RLOS summer blog
This page contains work updates when:
- Major milestones were achieved.
- A large part of the day was spent on a problem.
Basically, it contains the highlights of the project.
16th May 2:21 am:
- Moved cache writing from the parser threads to the learner thread. The following flow was constructed:
16th May 8:40pm
- On comparing the written cache file produced by the code of last commit, to the original vw, the cache files were not same. So, spent the entire time trying to debug.
- What works before last commit:
- Single thread writing works (cache file is the same as that of original vw)
- Multithread gives writing error.
- What works after last commit:
- Both single and multithread dont work. There are no errors, but the cache files are not the same as that of original cache.
18th May Tuesday
- Spent almost the entire day working on RLOS but failed:
- Trying to get passes part for multithreaded parsers ready, but failed.
20th May Thursday 10am (2 hr 15 min)
- Tried to ensure that a single parser thread executes the else block in the parser_dispatch_loop. Asked direction from mentors.
20th May Thursday 10:15pm (~2 hrs 30 mins)
- Cache writing part done for single thread.
21st May Friday (almost full day)
- Pool object error removed by carefully disposing the example.
- cache parser almost ready
- Made sure that:
- Without “-k, -c, –passes”:
- –num_parse_threads=1 works
- –num_parse_threads=10 works
- Without “-k, -c, –passes”:
- Completed the cache reader, but there was a bug in reading, probably related to buffer.
- Tried finding out the error in cache reader, but couldn’t.
22nd May Saturday (~2 hrs 30 mins)
- Fixed a bug in cache writer.
- Tried finding the bug in cache reader, but couldn’t.
27th May Thursday
- Bug found by Peter. Solved that, now probably the cache reader works with no issues.

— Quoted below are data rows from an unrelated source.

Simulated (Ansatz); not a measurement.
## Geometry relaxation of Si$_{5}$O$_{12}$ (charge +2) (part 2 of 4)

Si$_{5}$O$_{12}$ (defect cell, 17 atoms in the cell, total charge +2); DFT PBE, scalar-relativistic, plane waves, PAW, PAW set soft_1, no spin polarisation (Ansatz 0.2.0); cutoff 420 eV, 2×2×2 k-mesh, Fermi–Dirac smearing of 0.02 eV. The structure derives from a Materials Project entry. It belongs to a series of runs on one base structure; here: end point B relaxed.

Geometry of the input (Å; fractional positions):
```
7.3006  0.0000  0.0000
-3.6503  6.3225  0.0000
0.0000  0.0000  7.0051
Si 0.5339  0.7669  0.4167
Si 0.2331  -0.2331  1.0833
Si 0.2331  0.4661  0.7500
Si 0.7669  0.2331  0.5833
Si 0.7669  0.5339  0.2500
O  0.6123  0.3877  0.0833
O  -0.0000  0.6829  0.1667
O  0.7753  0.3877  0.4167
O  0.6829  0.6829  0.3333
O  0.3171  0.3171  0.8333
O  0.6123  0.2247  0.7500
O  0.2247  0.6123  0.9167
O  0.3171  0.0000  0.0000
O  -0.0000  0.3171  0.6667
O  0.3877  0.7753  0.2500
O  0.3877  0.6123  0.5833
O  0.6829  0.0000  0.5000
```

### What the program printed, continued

- Checked if passes work (after getting read cache ready):
- Single thread multiple passes: works sometimes (contention when passes > passes_allowed)
- Multi Thread multiple passes: works, but output is inaccurate sometimes
- Tried solving the issues, but failed.
9th June Wednesday
- Tried to incorporate yesterday’s solutions discussed on chat, but found more and more contentions.
10-11th June Thursday-Friday
- Made a separate branch, with a much simplified structure (moving the pass logic to the learner thread)
- Solved the issue of using shared data in setup examples, by moving that logic to the learner thread.
- Also separated the io_lines.pop() and other functions, from the reader function, thereby solving the cache “-k” option, which requires a change of the parser type.
14th June Monday
- Understood how JSON parsing works.
- Made it (single line multiple example which is the speciality of JSON) work, but order is lost for multiple parser threads.
16th June Tuesday
- Using a queue of vector of examples as the ready_parse_examples queue, to add support for JSON and DSJSON type examples, which can contain multiple examples in a single line.
16th July Friday
- Questions:
- How to run a single test case? How to run a single test file?
- Solving the multi_example_handler error.
19th July Monday
- Tried to solve the problem of multi_examples (optimizing it to reuse the example vectors). Looks like I might need help from Peter.
- Added some tests for the io and parser threads.
-
Added time measuring tests to find out how well the parser performs for multithreading.
- TODO:
- Test using multiple passes and using cache.
- Test using JSON parser \
24th July (Saturday):
- Thought of doing individual thread test on cache, but turned out to be not quite straightforward.
- Started using clusters to run tests (64 threads, 32 cores!)
- Used Callgrind to find which functions took the most CPU time
- Making scripts to perform tests on clusters
25th July (Sunday)
- Finally concluded that character length of examples determine the time taken by the parser.
- Added results to ppt
30th July (Friday)
- Added results of cache and JSON to ppt.
- Tried improving cache performance(trying out calgrind to check where it slows down).
31st July (Saturday)
- Ran all tests, finalized them, iterated and finally chose graphs for text, json and cache for 2 types of datasets.
8th August (Sunday)
- Almost entire week spent on preparing the blog, website and ppt.